The thought of opening a dispensary wasn’t serious at first. The idea bubbled up after Munsey and four other teachers went out for happy hour after they’d resigned last December.
“We were just joking around and stuff and said, ‘Wouldn’t it be hilarious if we opened a weed shop?’” Munsey recalled.
What started as a gag became reality when they put money toward their goal.
A lack of access to capital remains a critical challenge for women interested in opening a dispensary. The amount of money needed to launch a plant-touching business, or any business that directly handles cannabis plants or products, can easily exceed six figures, according to a 2021 MJBizDaily report about women and minorities in the cannabis industry.
Without networks of investors, it can be hard for women to come up with the funding. But the ladies at La Tiendita de Motita made it work.
Munsey pulled from her retirement and sold her truck to put money into the business. “I know that people had savings set aside that they pulled from, so this is like a true grassroots effort with no investors except for us,” Munsey said.
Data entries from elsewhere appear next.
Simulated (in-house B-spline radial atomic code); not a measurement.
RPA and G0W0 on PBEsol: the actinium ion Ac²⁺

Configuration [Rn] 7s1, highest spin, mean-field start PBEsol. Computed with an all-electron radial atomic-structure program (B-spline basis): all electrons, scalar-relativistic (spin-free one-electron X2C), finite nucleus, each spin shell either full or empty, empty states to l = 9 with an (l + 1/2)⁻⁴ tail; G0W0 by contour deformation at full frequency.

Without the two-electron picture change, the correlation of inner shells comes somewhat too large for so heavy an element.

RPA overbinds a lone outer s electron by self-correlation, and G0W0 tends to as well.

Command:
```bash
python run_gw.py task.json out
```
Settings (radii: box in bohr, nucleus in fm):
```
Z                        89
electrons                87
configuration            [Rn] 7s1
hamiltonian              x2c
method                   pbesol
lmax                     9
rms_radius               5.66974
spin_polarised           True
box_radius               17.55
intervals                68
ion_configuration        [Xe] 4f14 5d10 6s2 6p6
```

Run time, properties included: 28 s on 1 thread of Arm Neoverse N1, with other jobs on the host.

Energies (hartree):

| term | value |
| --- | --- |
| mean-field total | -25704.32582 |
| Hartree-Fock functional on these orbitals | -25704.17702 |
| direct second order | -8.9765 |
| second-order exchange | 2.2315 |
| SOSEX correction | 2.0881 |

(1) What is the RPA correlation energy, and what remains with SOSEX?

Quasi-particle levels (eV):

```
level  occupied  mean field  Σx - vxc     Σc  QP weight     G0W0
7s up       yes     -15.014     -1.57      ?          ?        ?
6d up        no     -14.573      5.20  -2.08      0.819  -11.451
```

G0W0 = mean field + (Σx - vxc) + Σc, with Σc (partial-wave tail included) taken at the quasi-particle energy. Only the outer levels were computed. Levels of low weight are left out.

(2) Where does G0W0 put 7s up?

As New Mexico sees its first year of recreational cannabis sales, the stigma around the plant still lingers in the Latino community.
La Tiendita de Motita officially opened in July, and since then, Munsey’s previous students have visited the shop. But many students’ parents have been hesitant to step inside.
“I had parents who won’t come in, but they’ll ask me to go out to their car to visit them, which is fine, and I will because they want to see me. But they won’t come into the store,” Munsey said.
Laura Lagarda, one of the co-founders of the shop, dealt with some uneasiness from her parents when she told them she was venturing into the cannabis business. Like some of the students’ parents, Lagarda’s father stayed in his car when he paid a visit to the storefront.
“As long as my husband and my kids support me, it’s all good,” Lagarda said.
The women behind La Tiendita de Motita plan to expand to farming and remain local by working with women and family-owned businesses. They hope to develop the strains that they’re known for.
“I just want to show people that we are highly educated women. We’ve all had previous professions. Many of us in this group have our master’s degree. So, yes, we’re women, but we’re going into this business,” said Munsey.